So, you are thinking of buying a property
To put it out there, I am a firm believer in buying property, as opposed to renting.
The salient factors, which sway me in favour of property ownership are 2 key points.
- Personal wealth
- Return on Investment (ROI)
Renting a house provides the advantage of being less expensive in the short term, being able to relocate on a whim and offers the opportunity of living in a more affluent neighbourhood. Maintenance of the house is the responsibility of the property owner and one’s income may be better spent on ‘other stuff’. And if the tenant has the good fortune of necessary maintenance being done timeously, the above makes pretty strong points in favour of renting, right?
Investing in property however means that moving on to a new location usually means moving with a profit i.e. when selling for whatever reason. Buying up? The profits from the first sale provides the deposit to buy into the neighbourhood, which you initially had to sacrifice moving to. If you are buying down, it is extra cash in your back pocket to dispose of, or invest, as you wish.
The perceived noose of property maintenance is offset by the freedom of homeownership, which eliminates the restriction of adapting your home, your haven, to your lifestyle.
There are real risks involved with investing in property, as with any other investment. Heaven forbid that when the time comes to sell that the reality is your haven aka your investment has no resell value. Convincing a property owner in this scenario that they should perceive that high monthly home loan instalment as the monthly rent that they would have paid? Well, that simply does not wash with me. Much as the cute cottage with the clichéd white-picket-fence grabbed your fancy in the ad, it is absolutely imperative that you conclude a sale after comparative house hunting. Estate agents are not tour guides. They are specialists with a wealth of knowledge, usually specific to their farm, which is the term used for the area that they specialise in. Ask as many questions as you need to before committing to a contract.

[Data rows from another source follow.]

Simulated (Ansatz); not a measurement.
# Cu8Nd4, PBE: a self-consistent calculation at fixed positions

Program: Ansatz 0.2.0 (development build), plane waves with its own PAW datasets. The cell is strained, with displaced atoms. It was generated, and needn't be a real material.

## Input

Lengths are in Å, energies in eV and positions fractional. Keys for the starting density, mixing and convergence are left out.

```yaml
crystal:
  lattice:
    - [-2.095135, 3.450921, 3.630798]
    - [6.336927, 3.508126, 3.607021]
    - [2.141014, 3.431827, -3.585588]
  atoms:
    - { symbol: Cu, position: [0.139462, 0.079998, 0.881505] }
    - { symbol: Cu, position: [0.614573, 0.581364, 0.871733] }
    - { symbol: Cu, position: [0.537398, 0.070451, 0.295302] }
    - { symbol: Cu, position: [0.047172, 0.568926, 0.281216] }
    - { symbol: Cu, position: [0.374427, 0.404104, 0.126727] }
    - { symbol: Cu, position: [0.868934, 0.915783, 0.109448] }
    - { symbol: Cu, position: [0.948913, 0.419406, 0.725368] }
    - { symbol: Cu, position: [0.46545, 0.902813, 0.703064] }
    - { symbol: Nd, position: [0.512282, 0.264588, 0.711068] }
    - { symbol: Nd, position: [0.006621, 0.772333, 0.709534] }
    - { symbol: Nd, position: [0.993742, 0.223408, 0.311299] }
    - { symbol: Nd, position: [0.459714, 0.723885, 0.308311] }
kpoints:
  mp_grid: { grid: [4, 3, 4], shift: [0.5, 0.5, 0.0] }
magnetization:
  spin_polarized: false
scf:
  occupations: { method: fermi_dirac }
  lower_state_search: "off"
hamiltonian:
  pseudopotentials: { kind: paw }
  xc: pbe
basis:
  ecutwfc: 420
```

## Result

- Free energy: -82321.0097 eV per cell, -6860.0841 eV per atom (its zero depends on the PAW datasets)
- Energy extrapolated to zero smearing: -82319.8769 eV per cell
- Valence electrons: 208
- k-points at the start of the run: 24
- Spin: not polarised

Home owners take on the responsibility of servicing a bond repayment, the upkeep of the property, insurance and rates and taxes. These obligatory expenses need to be factored into affordability. And not only in the current market but also taking into account affordability in the world of What If? Can you afford the repayments if the interest rate goes up? Or will your finances be flung into chaos if you find yourself in the crunch of an unexpected crisis? Mortgage bond originators are able to assist you with establishing the loan amount that you qualify for, and your affordability. Consultants work with the major banks and are up to date regarding the criteria of the various financial institutions. The service offered by real estate professionals and home loan consultants are free.
It makes sense to partner with a practitioner when considering taking the leap towards your long-term investment.